What is a Will and What Happens If I Don’t Have One?

 In Wills and Estates Law

A will is a document that provides instruction and direction on how you wish your estate to be dealt with upon your death.  A will may include such instructions as the appointment of estate trustees (also commonly referred to as executor), instructions for the gifting and disposition of your property, appointment of guardians for minor children (if necessary) and the creation of trusts.  Depending on the nature and extent of your assets, as well as your personal and family circumstances, a will may be simple or complex.

Under the Succession Law Reform Act, there are formalities required to ensure that a will is valid.  A will must be in writing and, subject to specific exceptions for members of forces on active service and holograph wills, a will is not valid unless:

  1. It is signed by the testator (the person making the will) or by some other person in his or her presence and by his or her direction;
  2. The testator makes or acknowledges the signature in the presence of two or more attesting witnesses who are present at the same time;
  3. Two or more of the attesting witnesses subscribe the will in the presence of the testator.

Members of the forces who are on active service may make a will by a writing, which is signed by him or her or by some other person in his or her presence and by his or her direction without any formality or any requirements of the presence of or attestation or signature by a witness.  The legislation also provides that a testator may make a valid will wholly in his or her own handwriting and signature without formality and without the presence, attestation or signature of a witness.  This is called a holograph will.

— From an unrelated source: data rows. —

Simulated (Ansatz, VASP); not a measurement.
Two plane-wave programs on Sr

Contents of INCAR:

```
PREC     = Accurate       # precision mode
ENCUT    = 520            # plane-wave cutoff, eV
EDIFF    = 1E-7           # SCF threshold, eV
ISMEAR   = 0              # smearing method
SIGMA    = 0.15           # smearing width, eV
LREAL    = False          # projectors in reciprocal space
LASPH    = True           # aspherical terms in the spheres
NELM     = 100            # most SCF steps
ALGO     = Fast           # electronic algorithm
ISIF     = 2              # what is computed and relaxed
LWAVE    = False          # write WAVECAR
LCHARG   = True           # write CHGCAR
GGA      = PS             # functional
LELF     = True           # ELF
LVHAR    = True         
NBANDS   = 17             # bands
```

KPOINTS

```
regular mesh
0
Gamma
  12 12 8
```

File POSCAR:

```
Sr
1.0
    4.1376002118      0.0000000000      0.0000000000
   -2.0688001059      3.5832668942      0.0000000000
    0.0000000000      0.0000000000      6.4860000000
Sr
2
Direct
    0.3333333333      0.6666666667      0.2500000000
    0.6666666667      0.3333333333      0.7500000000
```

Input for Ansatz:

The creation of a valid will allows the testator to set out exactly how their property will be distributed on death.  If you do not have a valid will, the disposition of your estate will be guided by the portion of the Succession Law Reform Act dealing with the distribution of an estate when there is no will, referred to as intestate succession.  This portion of the act sets out how your property will be divided, depending on whether you die leaving a spouse and/or children or only next of kin.  If there is no next of kin, the property of the estate becomes the property of the Crown.  Without a will in place, you lose control of how your property is distributed upon your death and it may be distributed in a manner that you would not have wanted.  There is also a much greater chance that family members left behind will have to resort  to litigation to resolve disputes about the estate.

For individuals with minor children, a will importantly includes the appointment of guardians for minor children.  As any parent knows, ensuring that your children are properly cared for in the event of an untimely death is of the utmost importance.  Ensuring that your wishes are stated, will help to avoid potential disputes among family members regarding your wishes.

In addition to the loss of control over the distribution of your property, if you die without a will, you will lose the opportunity to appoint an estate trustee.  The job of the estate trustee is an important one and the lack of appointment can create uncertainty and conflict for those left behind.  Your estate may end up being administered by someone you would not have wanted dealing with your estate.

Lastly, a valid will also provides an opportunity for effective estate tax planning, which ensures that more money will flow to the beneficiaries of the estate.

Regardless of the size of your estate, having a will in place ensures that your estate is dealt with according to your wishes and provides certainty for family members left behind.